What is the origin of the expression "I wouldn't ... for all the tea in China"? I've heard it from a British speaker, and I am guessing it may be of British origin, but I couldn't find a reference for it.
The Facts on File Dictionary of Cliché by Christine Ammer says:
not for all the tea in China Not at any price. Eminent lexicographers [such as Eric Partridge] agree that this term originated in Australia in the 1890s and soon spread to the rest of the tea-drinking English-speaking world. The OED cites K. Tennant's Ride on, Stranger (1943): "I'm not going to stand in my girl's light for all the tea in China."
The earliest result for "all the tea in China" in Google Books is in 1895's The Amateur Fisherman's Guide by Charles Thackeray. There's no preview so it cannot be verified, but it's plausible as Thackeray also founded the Amateur Fishermen's Association of New South Wales in 1895.

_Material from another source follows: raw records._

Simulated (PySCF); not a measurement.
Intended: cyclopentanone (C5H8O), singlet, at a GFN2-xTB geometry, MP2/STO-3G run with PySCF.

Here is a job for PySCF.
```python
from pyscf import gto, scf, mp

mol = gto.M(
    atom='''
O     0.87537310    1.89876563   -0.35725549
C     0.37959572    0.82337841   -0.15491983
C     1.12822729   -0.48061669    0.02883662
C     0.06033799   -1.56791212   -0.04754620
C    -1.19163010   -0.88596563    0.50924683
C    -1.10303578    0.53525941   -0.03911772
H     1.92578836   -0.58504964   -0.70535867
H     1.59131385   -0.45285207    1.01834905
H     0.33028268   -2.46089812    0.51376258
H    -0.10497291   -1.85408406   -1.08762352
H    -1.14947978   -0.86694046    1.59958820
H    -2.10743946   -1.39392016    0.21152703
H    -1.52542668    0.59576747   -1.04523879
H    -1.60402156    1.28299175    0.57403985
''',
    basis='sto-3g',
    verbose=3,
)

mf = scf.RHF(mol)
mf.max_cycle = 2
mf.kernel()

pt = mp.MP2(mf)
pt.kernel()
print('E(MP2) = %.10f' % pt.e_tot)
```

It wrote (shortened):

The earliest result The Phrase Finder can find to verify the date is from an Australian 1914, but I found an earlier instance in New Zealand's Marlborough Express of 9 September 1907 (actually in a "What The Papers Say" section, credited to the Post):
A short time ago the Celestial maiden would not exchange one of her tiny, disfigured feet for all the tea in China; if she lives long enough she will probably weep salt tears of regret that she is not in the fashion, and, even though respect for one's elders is commoner in China than it is in, say, New Zealand, may in her heart feel bitterness against her parents for not having been up-to-date.